Second to address the audience was Satoshi Miura, from the Embassy of Japan in Washington, DC. Mr. Miura discussed the legal framework from which Japan’s export laws and regulations are drafted. He noted that Japan’s Ministry of Economy, Trade and Industry (METI) was the primary agency to govern Japan’s exports on dual-use items and arms. Mr. Miura stated, however, that Japan does not allow export of arms, with few exceptions.
Mr. Miura discussed Japan's Center for Information on Security Trade Control (CISTEC), which is a coordinating group among industry, government and academia on security export controls in Japan. Among other things, CISTEC provides advice related to security export controls and can determine if items are regulated by export laws. CISTEC can also assist with export planning, negotiation, contract and license applications, if required.
The final speaker was Lynne C. Sabatino, Deputy Director of the Export Controls Division of Canada's Ministry of Foreign Affairs and International Trade. Ms. Sabatino noted that Canada and the U.S. have similar legal and regulatory frameworks, licensing procedures, enforcement and prosecution capabilities..
Export controls in Canada are administered by Foreign Affairs and International Trade Canada (FAITC) under the Export and Import Permits Act. Notable provisions within this Act include: 1) Area Control List, which is a list of countries (currently Burma and Belarus) that Canada deems it necessary to control the export of any goods and any export to these two countries requires a license; and 2) Export Control List, which are goods controlled for enumerated purposes (e.g. of U.S. origin, on Canada’s export control list, etc.).
Ms. Sabatino pointed out that a general export permit is needed for all U.S. goods being reexported from Canada, except when being exported to Cuba, North Korea, Syria, Iran and Sudan, although such a permit would not likely be granted.
Ms. Sabatino closed her remarks by discussing a major difference in Canada’s Controlled Goods Program, a security related initiative. The Controlled Goods Program regulates the examination, possession and transfer of controlled goods in Canada and any company that is in possession of these goods must be registered. In addition, a U.S. company would not be able to transfer any goods to a Canadian company, unless that Canadian company was registered.

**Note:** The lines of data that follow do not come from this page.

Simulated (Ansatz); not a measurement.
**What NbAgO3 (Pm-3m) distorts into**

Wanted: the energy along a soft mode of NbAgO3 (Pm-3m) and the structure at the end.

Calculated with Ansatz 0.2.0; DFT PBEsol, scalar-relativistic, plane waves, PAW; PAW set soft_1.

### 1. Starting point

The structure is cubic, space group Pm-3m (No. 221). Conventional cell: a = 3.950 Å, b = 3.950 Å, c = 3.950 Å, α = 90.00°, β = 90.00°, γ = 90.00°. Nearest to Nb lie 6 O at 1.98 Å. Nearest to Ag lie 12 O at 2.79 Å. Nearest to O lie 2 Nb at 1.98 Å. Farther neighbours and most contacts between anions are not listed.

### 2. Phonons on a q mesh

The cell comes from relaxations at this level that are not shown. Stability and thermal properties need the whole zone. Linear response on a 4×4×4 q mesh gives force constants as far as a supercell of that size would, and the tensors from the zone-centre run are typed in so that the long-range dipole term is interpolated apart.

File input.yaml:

In answering questions, Mr. Chivers stated that within the EU, a license is required from where the exporter is based, not where the goods may be physically located. For example if goods are to be exported from France, but a forwarder is located in the U.K., a U.K. license would be needed in order to export.
Ms. Sabatino answered a question related to Cuba stating that if a good is not on Canada’s controlled list, and is not made in the U.S., only then would it be possible to export to Cuba.
Mr. Miura stated in the question and answer session that there are no current plans to translate the Japanese export regulations to English, but that the Japanese version is available online.